How reliable are plasmas

admin_exported

New member
Aug 10, 2019
2,556
4
0
Visit site
I am about to ditch my crt and am planning to buy a Pioneer plasma. I note that there is a massive difference in price with and without a 5 year guarantee and cannot find any articles regarding reliability. Help please!
 
A

Anonymous

Guest
In terms of picture quality the Pioneer is about the best on the market. But as you say, it costs quite a bit more than it's rivals. I think you are buying picture quality rather than more reliability. I'm not sure there is much difference between Pioneer and Panasonic in reliability. I think they claim that the average plasma should be able to deal with 100000 hours before it starts to fade away. Which works out at about 11 years of 24 hour a day TV.
 
A

Anonymous

Guest
AS with anything you pay your money and you take your chances! I ttend to think that if someething is going to go wrong with an electrical device it will happen very early on or not at all.

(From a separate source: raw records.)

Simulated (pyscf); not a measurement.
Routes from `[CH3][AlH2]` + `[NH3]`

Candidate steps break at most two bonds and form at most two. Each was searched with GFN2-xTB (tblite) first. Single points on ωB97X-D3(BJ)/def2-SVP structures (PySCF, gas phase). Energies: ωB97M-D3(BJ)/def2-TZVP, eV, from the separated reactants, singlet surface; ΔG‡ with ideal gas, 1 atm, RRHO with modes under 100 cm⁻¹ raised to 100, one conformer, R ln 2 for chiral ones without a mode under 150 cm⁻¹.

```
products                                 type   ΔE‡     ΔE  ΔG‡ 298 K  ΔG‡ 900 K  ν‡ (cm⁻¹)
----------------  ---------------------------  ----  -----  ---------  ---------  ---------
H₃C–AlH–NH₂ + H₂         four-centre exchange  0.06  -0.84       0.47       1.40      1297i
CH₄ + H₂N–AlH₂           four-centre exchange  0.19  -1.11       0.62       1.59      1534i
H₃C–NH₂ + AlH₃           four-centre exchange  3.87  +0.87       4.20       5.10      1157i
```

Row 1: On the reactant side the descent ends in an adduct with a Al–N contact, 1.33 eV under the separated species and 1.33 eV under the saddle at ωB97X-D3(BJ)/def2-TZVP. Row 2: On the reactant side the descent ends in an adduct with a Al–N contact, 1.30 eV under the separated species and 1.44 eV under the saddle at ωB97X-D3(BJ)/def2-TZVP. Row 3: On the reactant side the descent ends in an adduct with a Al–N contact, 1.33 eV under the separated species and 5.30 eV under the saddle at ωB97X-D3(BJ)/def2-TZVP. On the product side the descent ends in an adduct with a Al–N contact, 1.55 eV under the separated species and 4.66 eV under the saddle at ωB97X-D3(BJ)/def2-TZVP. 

That said yiou can take precautions such as plugging it into a surge protector and stuff like that.
 
A

Anonymous

Guest
The Which magazine recommends several Panasonic plasmas. It doesnt recommend any brand it considers "unreliable"
 
A

Anonymous

Guest
I'd infer from that that "Which?" Could (but probably aren't) taking backhanders from Panasonic (!)

And how do I do Smileys on this thing?
 
A

Anonymous

Guest
[quote user="Andrew Everard"]

So do we infer from that that in the opinion of Which? only Panasonic plasmas are reliable?

[/quote]

No your inverse logic is flawed!!

No, what I said was they recommed some Panasonic plasmas so they wont be unreliable.

They may well recommend other plasmas.

And even it is reliable they may not recommend it because of other problems, like poor SD performance.
 

Andrew Everard

New member
May 30, 2007
1,878
2
0
Visit site
[quote user="rewerb"]No your inverse logic is flawed!! [/quote]

Oh right, just inverse logic based on the evidence you provided. I don't read Which? - they get it so spectacularly wrong far too often...
 
A

Anonymous

Guest
Dont wish to be pedantic, but I provided some evidence and you lept to an incorrect logical conclusion.

But you could be right about Which? getting it wrong, noone is infallible.

In terms of reliability, though, which is what the original question was about. Which? do lots of surveys of their members (Joe Public) to gather actual breakdown statistics. So in this case they are probably right.

I have to declare a vested interest here, I am a paid up member of the Consumers Association.
 
A

Anonymous

Guest
But surely :) surveys of their members, being a very limited sample, cannot be said to be representative of anything very much! I read all the blurb in Which! before commencing my 'research' and they seemed to still habour all the old plams issues of 'high energy burn, limited life and screen burn! All a little off the pace I thought! :) JJ
 
A

Anonymous

Guest
[quote user="JoJoW"]But surely :) surveys of their members, being a very limited sample, cannot be said to be representative of anything very much! I read all the blurb in Which! before commencing my 'research' and they seemed to still habour all the old plams issues of 'high energy burn, limited life and screen burn! All a little off the pace I thought! :) JJ[/quote]

They certainly moan about high energy use (it's those green issues again!), but not screen burn nor limited life. If they did they would not recommend any plasmas. As it is, for screen size 42" and above,they have 7 screens on their web site's recommended list and they are all plasma. (Pioneer or Panasonic).
 
A

Anonymous

Guest
I've had my pioneer PDP506XDE Plasma for around 3 years, still going a treat. Screenburn hasn't even been an issue. I understand Pioneer were doing a free 5 year warranty during march so that inspires a lot of confidence in buyers as well. It is unfortunate that you missed it.